Council resolutions support coastal plan, oil response

May 25th, 2010 | By | Category: Top Story

As the frontline fight to protect St. Bernard Parish’s marshes from the oil spill continued this week, the parish council addressed the need for coastal restoration and oil spill protection legislatively through a series of resolutions during its May 18 meeting.

The first resolution voiced council support for establishing an East Biloxi Marsh shoreline barrier zone, one of several components of the parish’s coastal restoration plan. The plan, years in the making, is currently undergoing a major post-Katrina update due to the massive changes wrought by the storm.

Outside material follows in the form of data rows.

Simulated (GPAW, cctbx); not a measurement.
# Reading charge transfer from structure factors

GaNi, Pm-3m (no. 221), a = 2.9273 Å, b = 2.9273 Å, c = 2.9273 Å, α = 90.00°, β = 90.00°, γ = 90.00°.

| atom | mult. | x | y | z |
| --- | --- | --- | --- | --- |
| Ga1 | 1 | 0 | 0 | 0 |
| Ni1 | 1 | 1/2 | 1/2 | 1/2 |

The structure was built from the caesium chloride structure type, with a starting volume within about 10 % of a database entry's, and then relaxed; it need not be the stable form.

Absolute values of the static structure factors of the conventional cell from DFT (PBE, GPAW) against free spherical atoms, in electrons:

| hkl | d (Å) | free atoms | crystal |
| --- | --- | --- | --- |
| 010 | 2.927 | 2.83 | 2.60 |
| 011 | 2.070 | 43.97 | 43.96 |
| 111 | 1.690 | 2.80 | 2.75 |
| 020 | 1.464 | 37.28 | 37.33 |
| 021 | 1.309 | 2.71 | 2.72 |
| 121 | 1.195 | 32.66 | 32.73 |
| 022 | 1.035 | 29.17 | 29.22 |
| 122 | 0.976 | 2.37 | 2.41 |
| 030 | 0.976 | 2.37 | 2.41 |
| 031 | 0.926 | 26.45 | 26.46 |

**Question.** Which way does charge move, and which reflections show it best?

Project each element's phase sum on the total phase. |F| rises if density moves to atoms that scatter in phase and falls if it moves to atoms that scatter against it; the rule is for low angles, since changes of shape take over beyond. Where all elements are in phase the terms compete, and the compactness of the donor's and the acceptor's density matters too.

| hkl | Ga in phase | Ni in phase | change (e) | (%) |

Sherwood Gagliano, renowned geological expert on Louisiana’s coast and CEO of Coastal Environments Incorporated, has partnered with the parish’s Coastal Zone Advisory Committee to update the plan. He presented the Biloxi Marsh shoreline component to the council this week.

“In developing the plan with the Coastal Zone Advisory Committee, it became clear that one of the greatest priorities is the East Biloxi Marsh,” Gagliano said. “The feeling was that, since the Chandeleur Islands have essentially disappeared, [the East Biloxi Marsh] is the shoreline of St. Bernard Parish.”

And that outer shoreline, according to both Gagliano and the resolution, is crucial, not just to the fishing industry and for flood protection in St. Bernard Parish, but also to all the Metro New Orleans parishes and Southwest Mississippi.

“This has emerged as the highest priority,” Gagliano said. “It protects the urban areas of the parish. It’s where our fisheries are. It acts as a buffer for the New Orleans area.”

The plan calls for placing some type of shoreline barrier or armor along the outer edge of the Biloxi Marsh in order to “both reduce tropical storm surge and retard erosion along Louisiana’s muddy shorelines and thereby reduce wetland loss,” according to the resolution.

Gagliano said the coastal plan does not specify what material the barrier would be made of. During the meeting, District E Councilman Fred Everhardt floated the idea of using concrete from closed portion of the Interstate 10 Twin Spans. Gagliano said heavy rocks or submersible concrete barges could also work. He said his team has even discussed placing materials along the inside of the barrier to assist with stabilization while doubling as new oyster reefs.

Gagliano pointed out that all those discussions occurred over the past months, prior to the oil spill. The proposed East Biloxi Marsh shoreline is just where St. Bernard fishermen have been laying protective boom to keep oil out of the march.

“If [the barrier] was there now, we would already have that line of defenses,” he said. “We would just have to put oil booms to cover the tidal gaps along the shoreline.”

Gagliano told the council that the most obvious party to implement the shoreline establishment plan is the Army Corps of Engineers. The resolution calls specifically for the Corps to consider incorporating the shoreline project into the Mississippi River-Gulf Outlet Ecosystem Restoration Plan, which is due to be completed soon.

“While the plan might include the entire Pontchartrain Basin, by far the greatest damage caused by the MRGO is in St. Bernard,” he said.

But because the proposed shoreline would provide a significant barrier to the growing oil spill, Gagliano also thinks British Petroleum could cover at least some of the cost of implementation.

“I think it would be appropriate for some BP participation as mitigation for the blowout,” Gagliano said. “After all, [for] the very fishermen who are out of work and whose lives are being most affected, right behind that barrier is an important fishing ground.”

The resolution instructs the parish president to forward a copy of the resolution to President Barack Obama, the National Oceanic and Atmospheric Administration, top officials with the Corps of Engineers, the parish’s federal and state congressional delegations, local parish presidents, and other top officials.

“This kind of message from local officials is incredibly strong and it’s difficult to ignore,” Gagliano said.

Later in the meeting, the council also passed a resolution in support of a U.S. Senator Mary Landrieu-supported amendment to the Disaster Relief and Summer Jobs Act of 2010 which would extend some financial relief to out-of-work fishermen through the Small Business Association.

Both measures were passed unanimously.